House rules chez Stewart are that if you scratch, you can put the ball back on the table and give the other player two turns — a loophole we both take advantage of thanks to the distractions of a wide-ranging and provocative conversation for our March cover story. From mummies to minivans and Barbie to the royal family, here are some choice outtakes that didn’t make it into the article.

She’s into the sex scenes in Love Lies Bleeding

“Men that I would talk to would be like, ‘Oh, it’s really gnarly,’” she says of one scene in particular (if you’ve seen the movie, you know which one). “And I’m like, ‘Really? I think it’s really hot and fun.’ Movies about female bodies are so rare. It is not something that we’re given a lot. And it’s not graphic either,” she adds, pointing out that, while the characters discuss sexual acts, very little is actually shown on screen. “It’s really only the dialogue [that] insinuates the physicality of it. You might see a side boob or something, but it’s almost like it’s more intense because it’s being talked about — because then it opens up the mental pictures. So much of what women experience sexually is without looking.”

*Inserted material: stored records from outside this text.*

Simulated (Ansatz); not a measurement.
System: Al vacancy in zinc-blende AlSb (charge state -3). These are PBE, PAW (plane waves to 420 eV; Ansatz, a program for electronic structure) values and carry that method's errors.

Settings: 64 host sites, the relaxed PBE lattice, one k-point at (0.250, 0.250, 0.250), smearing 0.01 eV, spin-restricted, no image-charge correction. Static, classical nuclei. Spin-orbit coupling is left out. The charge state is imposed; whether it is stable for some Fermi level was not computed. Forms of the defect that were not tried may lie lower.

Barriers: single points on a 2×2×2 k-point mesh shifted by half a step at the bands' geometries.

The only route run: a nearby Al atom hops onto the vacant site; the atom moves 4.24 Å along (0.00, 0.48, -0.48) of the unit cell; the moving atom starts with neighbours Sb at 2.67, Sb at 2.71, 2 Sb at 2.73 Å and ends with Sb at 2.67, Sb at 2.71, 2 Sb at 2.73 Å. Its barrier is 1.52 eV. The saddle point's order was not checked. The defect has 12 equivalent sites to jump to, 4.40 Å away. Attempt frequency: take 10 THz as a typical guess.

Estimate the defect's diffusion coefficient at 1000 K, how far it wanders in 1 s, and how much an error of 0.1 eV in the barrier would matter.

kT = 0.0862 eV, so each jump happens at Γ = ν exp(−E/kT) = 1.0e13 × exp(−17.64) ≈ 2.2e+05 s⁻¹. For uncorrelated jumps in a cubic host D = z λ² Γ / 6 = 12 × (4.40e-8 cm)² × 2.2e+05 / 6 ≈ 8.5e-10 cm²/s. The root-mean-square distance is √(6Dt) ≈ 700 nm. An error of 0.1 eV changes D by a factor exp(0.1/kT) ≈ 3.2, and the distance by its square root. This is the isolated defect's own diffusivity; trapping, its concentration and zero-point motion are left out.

She thinks the best directors are monstrous — in a good way.

“My favorite directors have such immense capacity and such a complete clear addiction to the path that they’re on that you can throw anything at them, and there’s no way to take them off the path,” Stewart says. “It’s like you need to be psychotic and monstrous, very narcissism-adjacent, to just go, ‘I’ll take the job of deciding fucking everything.’” But, she adds, it’s this obsession with one vision that frees her up to do her thing. “You need that person to have that. And as an actor, I am so willing to just cease to exist and live fully in service of whatever the fuck that is. Like, ‘My sporadic, spastic, impulsive, potentially treacherous ideas? I’m going to throw all of them at you, dude. Because I’m not thinking. That’s your job.’”

She’s curious if Prince William and Prince Harry have seen Spencer.

“I wonder about how they consume content regarding their lives,” Stewart says. “I would assume they’re all sitting there watching The Crown, but maybe not. Maybe they never touched it.” She’s thought about what would happen if she ever ran into Princess Diana’s children, and “if there would be any interaction or a response that wasn’t: ‘Oh, hey.’ It’s really tricky. The movie is such a poem — we were on their fucking side — but at the same time, of course, I think there’s no way for those people to not feel stolen from.” 

She thinks Greta Gerwig is doing God’s work. 

“It’s almost like the aperture of your pupil starts off normal — this is what we’re used to looking at — but by the end of the film, the circumference of your pupils are going to blow your fucking mind,” she says of the experience of watching Barbie. “We’re really letting all the light in. It’s like The Matrix.

“And honestly, fucking Greta Gerwig? I literally am in such complete awe of that person. She consistently made spectacular work that felt like her and clearly came from her — she is clearly the captain of those ships — but then she made this thing. It’s hard to make things that we haven’t seen before. I don’t know how she was allowed to do that, how she actually got it through. How did so many people sign off on this? She’s doing God’s work, dude. We don’t really know each other, but if I saw her, I would be happening at her. She’s a national treasure.”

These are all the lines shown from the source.